Posted by Jonathan
It’s no secret that air travel is a highly sensitive and controversial topic when it comes to the climate. The industry is under intense scrutiny to reduce it’s CO2 emissions, with many calling for people to give up flying altogether to help decrease the impact on the planet.
It’s estimated that aviation is responsible for 2.4% of global CO2 emissions, and around 5% of global warming – a substantial figure when only a very small percentage of the world’s population flies frequently.
Cue sustainable aviation fuels (SAF), which although may not be the ‘cure’ to saving the planet, they are certainly helping to transform the aviation industry for the better.
What are Sustainable Aviation Fuels?
Simply put, SAF is a renewable or waste-derived aviation fuel that produces a smaller carbon footprint and fewer harmful emissions when compared to conventional jet fuel. SAF can be produced from a variety of sustainable ‘feedstocks’ which include food and agricultural waste, cooking oil, animal waste (such as manure or fat), forestry waste and dedicated crops such as wood, fast-growing plants, and algae.
SAF can be created through a variety of technologies and can be utilised by any aircraft that’s certified to use the current specification of jet fuel. Known as ‘drop-in fuels’ they can be blended at up to 50% with traditional jet fuel, with no changes required to the fuelling infrastructure of an aircraft.

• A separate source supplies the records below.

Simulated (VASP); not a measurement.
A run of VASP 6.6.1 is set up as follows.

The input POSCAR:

The Impact of Sustainable Aviation Fuels
It’s predicted that by 2050, the number of aviation passengers will double to 8 billion so the industry must take steps to reduce emissions. Several airlines have committed to producing zero carbon emissions by this same year, so there is an intense demand for SAF development.
SAF has the potential to provide a lifecycle carbon reduction of up to 80% compared to the traditional jet fuel it replaces. There is almost a net-zero creation of carbon dioxide with these fuels – for instance, fuels created by plants burn almost the same amount of carbon dioxide that’s absorbed by the plants grown to make it. SAF improves aircraft performance – it burns cleaner in aircraft engines as it contains fewer impurities such as sulphur, oxygen, and aromatics. It also reduces environmentally damaging gases, such as methane, produced by matter that would otherwise be left to decompose in landfill.
Alongside this, SAF creates economic opportunities. Growing biomass crops not only provides revenue streams for farming communities, but it can also work to improve water quality and quantity, increase biodiversity and carbon in the soil, while simultaneously reducing methane gas—a key contributor to climate change. If a country can grow its own biomass for SAF then this also reduces the need to transport fuel from a limited number of oil-producing countries – which in turn creates huge carbon emissions.
The Future is Sustainable
Although SAF is still a relatively new concept, over 370,000 commercial flights have used it since 2016, with the first-ever flight using 100% sustainable aviation fuel in a commercial aircraft taking place in Sweden earlier this year.
Yet, despite the clear need for SAF, higher costs are limiting its production. SAF requires long-term investment in advanced technologies to meet ambitious goals set by the industry in depleting emissions. However, when SAF in its ‘early stages’ has presented such promising results, what better investment could be made than one that preserves the planet for future generations?